Dave Douglas on Wayne Shorter

Dave Douglas: Music, Commerce and Culture Wars

I have to say that when Wayne Shorter started leading a small group again and I heard them, what they were doing—he’s always been an inspiration for me, but I think that the way that they were doing it was so, I hate the word “revolutionary,” but revolutionary! It was a way of taking the songs and then throwing out your assumptions about the way they’re supposed to be played, and who’s supposed to play what part, and what’s supposed to happen when, and what does the idea of tempo, and key, and texture mean. And they shook it all up and poured it out on the table and it’s this beautiful mosaic of all the constituent parts of the music—but without the glue of all of our assumptions about the way it’s supposed to be.

I like the part about assumptions. One of my major musical breakthroughs came when i realized that my preconceptions about what I was expected to play or what I thought people wanted to hear were all baloney.

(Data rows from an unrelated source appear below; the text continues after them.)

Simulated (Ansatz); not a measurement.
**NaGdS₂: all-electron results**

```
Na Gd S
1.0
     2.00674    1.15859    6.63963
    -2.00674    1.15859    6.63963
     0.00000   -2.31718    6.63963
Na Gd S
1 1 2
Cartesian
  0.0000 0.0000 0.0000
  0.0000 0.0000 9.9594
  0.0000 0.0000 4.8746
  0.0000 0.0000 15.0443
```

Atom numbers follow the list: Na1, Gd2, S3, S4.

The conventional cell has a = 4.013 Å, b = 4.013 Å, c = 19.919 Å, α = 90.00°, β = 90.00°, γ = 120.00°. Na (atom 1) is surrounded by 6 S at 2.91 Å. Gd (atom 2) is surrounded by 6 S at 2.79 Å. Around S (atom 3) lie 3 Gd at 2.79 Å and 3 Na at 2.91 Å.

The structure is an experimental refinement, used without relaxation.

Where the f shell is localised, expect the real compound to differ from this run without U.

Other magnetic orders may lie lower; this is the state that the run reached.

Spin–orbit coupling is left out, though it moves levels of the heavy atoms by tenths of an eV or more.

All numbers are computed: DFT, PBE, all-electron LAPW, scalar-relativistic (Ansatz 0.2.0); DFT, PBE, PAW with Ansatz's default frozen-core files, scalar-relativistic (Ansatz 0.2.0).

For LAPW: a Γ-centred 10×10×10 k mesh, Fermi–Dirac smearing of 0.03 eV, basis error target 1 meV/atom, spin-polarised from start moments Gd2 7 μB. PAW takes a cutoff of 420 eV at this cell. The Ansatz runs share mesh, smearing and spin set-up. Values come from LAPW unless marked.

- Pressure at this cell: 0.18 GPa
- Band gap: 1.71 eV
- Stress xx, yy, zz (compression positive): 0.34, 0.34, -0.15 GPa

The rest of the DD interview is good as well, and it covers a lot of bases.

2 thoughts on “Dave Douglas on Wayne Shorter”

  1. Yeah, I’ve seen them live and they are amazing. I find it harder to listen to their recordings and I wonder about that. It makes me think that their approach iimplies that the live performance will always outshine the recording. Even their live album. Maybe it’s just my mind…

  2. I think music that is so heavily based on interaction between the musicians is always better live. As a listener you have much more awareness of the flow of the interaction when you have the visual experience as well as the aural experience. Plus you really get the vibe of the space and the people live. That is much harder to cpature on a recording.